Around The World Voyage : Commentary
0330 Pacific Daylight Time
North Longitude 128.14.953
West Heading 240m
Speed 6.2 knots
Like the giant roof being opened in a sports stadium, half of the sky behind me is cloud covered, but ahead, a multitude of clear stars finally becomes visible. We must be entering the genuine Trades, with a clearing sky, and 15 knots of breeze on our port quarter.
The wind has clocked around about 180 degrees since we departed Dana Point.
And now, the moon shows itself, sending down a silver shimmer on the sea behind us. I turn off the Boticelli and open the tops of the both Dutch doors in the wheelhouse so I can hear, in natural stereo, the bow wave foaming along both sides of Nordhavn.
Dana Point to Honolulu
0500 Pacific Daylight Time
Zowie! The gentle swell and steady breeze of the Trades are working wonders on our Speed Over Ground (SOG). Since I took the watch, our speed has increased to 6.4 knots from 6.2, the fastest yet on this passage.
(Later, other members of the crew loudly question the 6.4 knots, saying I must have throttled up during my watch.)
Dana Point to Honolulu
1215 Pacific Daylight Time
Speaking of crew, it's time I formally introduced them.

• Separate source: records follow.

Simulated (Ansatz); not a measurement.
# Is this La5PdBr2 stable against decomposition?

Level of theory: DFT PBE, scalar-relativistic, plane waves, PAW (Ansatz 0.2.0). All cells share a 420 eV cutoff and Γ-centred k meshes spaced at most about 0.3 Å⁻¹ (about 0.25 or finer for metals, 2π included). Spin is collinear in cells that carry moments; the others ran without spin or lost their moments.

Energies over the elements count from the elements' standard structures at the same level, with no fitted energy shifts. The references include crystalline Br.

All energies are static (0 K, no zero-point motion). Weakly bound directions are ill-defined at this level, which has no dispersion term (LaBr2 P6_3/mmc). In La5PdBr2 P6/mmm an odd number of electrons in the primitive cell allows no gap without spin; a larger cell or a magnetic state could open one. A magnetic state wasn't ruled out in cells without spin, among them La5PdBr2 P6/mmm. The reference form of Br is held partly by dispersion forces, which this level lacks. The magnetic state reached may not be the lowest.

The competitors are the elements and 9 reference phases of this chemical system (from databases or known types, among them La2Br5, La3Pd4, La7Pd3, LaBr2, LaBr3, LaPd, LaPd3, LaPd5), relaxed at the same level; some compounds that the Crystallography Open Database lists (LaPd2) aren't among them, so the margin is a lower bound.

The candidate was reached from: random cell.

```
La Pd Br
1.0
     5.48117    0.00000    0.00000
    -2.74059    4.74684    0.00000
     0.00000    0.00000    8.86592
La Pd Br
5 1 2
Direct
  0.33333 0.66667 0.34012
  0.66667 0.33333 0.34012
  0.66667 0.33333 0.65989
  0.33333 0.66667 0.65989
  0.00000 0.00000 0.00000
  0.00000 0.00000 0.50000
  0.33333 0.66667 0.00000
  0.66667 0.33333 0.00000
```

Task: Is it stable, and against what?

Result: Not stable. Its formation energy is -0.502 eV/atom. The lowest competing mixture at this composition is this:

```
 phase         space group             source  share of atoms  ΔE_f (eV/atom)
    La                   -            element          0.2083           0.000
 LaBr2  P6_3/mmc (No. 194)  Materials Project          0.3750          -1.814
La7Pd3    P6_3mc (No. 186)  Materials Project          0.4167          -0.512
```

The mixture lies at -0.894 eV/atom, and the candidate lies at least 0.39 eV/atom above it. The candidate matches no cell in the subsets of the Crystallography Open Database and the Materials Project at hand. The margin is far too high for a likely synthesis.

The captain of the ship is Jim Leishman, one of the founding partners of Pacific Asian Enterprises, creators and builders of the Nordhavn range of passagemakers that dominate the power segment of the trawler market. The director of the Nordhavn 40 circumnavigation project at PAE, Jim will get off the boat in Hawaii to rejoin it later in its 23,000-nautical-mile trek around the planet.
Taking over as captain for the leg from Honolulu to Singapore will be Dave Harlow, a friend of Jim and his brother, Jeff, since childhood in San Clemente, California. Dave has been with PAE for eight years, project manager of the 46- and 50-footers for the last five years during which he has overseen the construction and commissioning of 50 vessels.
Jim and Dave have colossal amount of sea time behind them, especially on Nordhavns. To say they are intimately acquainted with the 40 and its systems would be a gross understatement.
Fuller biographical information on Jim and Dave can be found in the On File section of the Nordhavn 40 Around The World feature.
The third member of the crew is Eric Leishman, Jim's 17-year-old son who is a high-school senior fortunate enough to be able to make an arrangement with his teachers for time off. If he completes a journal of the voyage and other assignments, Eric will not be reported to the truancy patrol.
Me, myself, I provided some background on my participation in the first report in this series.
Every 24 hours, we each stand watch twice for three hours, which leaves 18 hours for eating, sleeping, reading, e-mail, and exchanges of views and experiences about boats, motorcycles, and other endearing topics.
The unseen participant in all this is Bob Towery back at trawlerworld.com who uploads these reports almost as quickly as I can churn them out.
I'm using Jim's new HP Pavilion XH545 laptop to write the reports, and transfer them to a diskette for the trip up to the wheelhouse and the ship's computer which is a Toshiba Satellite model purchased at Costco. Outlook Express is the e-mail program used for transmission of messages via the resurrected Iridium satellite telephone system.
Iridium is currently the best way to stay connected by telephone anywhere in the world.
The hardware costs about $1,000, the antenna is tiny, and the usage toll is $1.50 per minute, anytime, anywhere, without any long-distance surcharge. That's a great deal, especially if you're circumnavigating, and the clarity in voice mode is startling, without any annoying delay.